Backpage Faces Court Sanctions Over False Statements for 3rd Time

The Missouri state attorney general has asked a court to slap the now-shuttered classified ad site Backpage.com with new criminal penalties and fines because, Josh Hawley says, the company lied to a federal judge in a lawsuit over Backpage’s role in promoting sex trafficking, according to KBRK TV News in Springfield, Missouri.

Hawley become the third law enforcement official to seek sanctions against Backpage for denying in court that it knowingly ran ads for illegal prostitution, including the trafficking of underage victims. In April, about three weeks after federal authorities seized the site and shut it down, Sheriff Tom Dart of Cook County, Illinois, asked a court to sanction Backpage.

The site had sued Dart over his attempt to persuade major credit card companies to cut Backpage off, claiming that Dart was violating its First Amendment rights. In the 2015 lawsuit, Backpage denied that it knowingly took ads for the sex trafficking of children.

The company said the same thing in a 2017 lawsuit against Hawley, in which Backpage tried to shut down Hawley’s investigation into the site’s alleged trafficking involvement. And earlier this month a judge in Pierce County, Washington, ordered the company to pay $200,000 to two girls who say they were trafficked via the site, The Olympian newspaper reported.

In that court case, Backpage also denied that they knowingly ran ads for sex trafficking in underage kids.

But in early April, Backpage CEO Carl Ferrer took a plea deal and agreed to cooperate with prosecutors, as AVN.com reported. As part of that deal, Ferrer, 57, admitted that Backpage knowingly ran ads for illegal sex services, and even edited advertisements specifically to conceal the true nature of the services being advertised.

Ferrer’s admissions to prosecutors directly contradict earlier denials made by the company, including those made in legal documents and lawsuits filed by Backpage against law enforcement.

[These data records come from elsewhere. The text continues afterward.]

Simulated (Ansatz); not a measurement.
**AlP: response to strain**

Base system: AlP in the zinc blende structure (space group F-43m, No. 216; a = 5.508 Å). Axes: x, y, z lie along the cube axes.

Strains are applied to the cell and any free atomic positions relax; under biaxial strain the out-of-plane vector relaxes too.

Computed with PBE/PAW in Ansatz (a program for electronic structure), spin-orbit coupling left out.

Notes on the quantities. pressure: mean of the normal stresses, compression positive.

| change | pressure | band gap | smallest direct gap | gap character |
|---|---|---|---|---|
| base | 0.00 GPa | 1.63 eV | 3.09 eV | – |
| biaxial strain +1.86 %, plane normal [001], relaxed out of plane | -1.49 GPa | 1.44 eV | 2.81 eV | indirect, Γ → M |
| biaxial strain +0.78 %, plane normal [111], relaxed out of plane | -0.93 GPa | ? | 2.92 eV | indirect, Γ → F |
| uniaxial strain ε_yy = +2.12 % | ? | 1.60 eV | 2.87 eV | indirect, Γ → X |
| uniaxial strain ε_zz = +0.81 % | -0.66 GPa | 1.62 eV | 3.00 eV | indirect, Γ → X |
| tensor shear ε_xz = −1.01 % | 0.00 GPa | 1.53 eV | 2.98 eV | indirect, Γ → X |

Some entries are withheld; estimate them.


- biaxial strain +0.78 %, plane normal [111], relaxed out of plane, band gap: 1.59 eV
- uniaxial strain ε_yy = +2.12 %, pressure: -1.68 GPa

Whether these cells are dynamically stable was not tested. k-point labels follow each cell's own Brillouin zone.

The company’s lawsuit against Hawley in Missouri, claiming that Hawley’s investigation violated the site’s First Amendment rights, was tossed by a federal judge last November. But the attorney general now wants a court to impose new penalties, including forcing Backpage to pay back the state for legal costs incurred fighting the Backpage lawsuit.

Despite Ferrer’s guilty plea, the site’s co-founders—Michael Lacey and James Larkin—have entered not guilty pleas on a 93-count indictment that hits them with money laundering charges. Their trial is not scheduled to begin until January of 2020.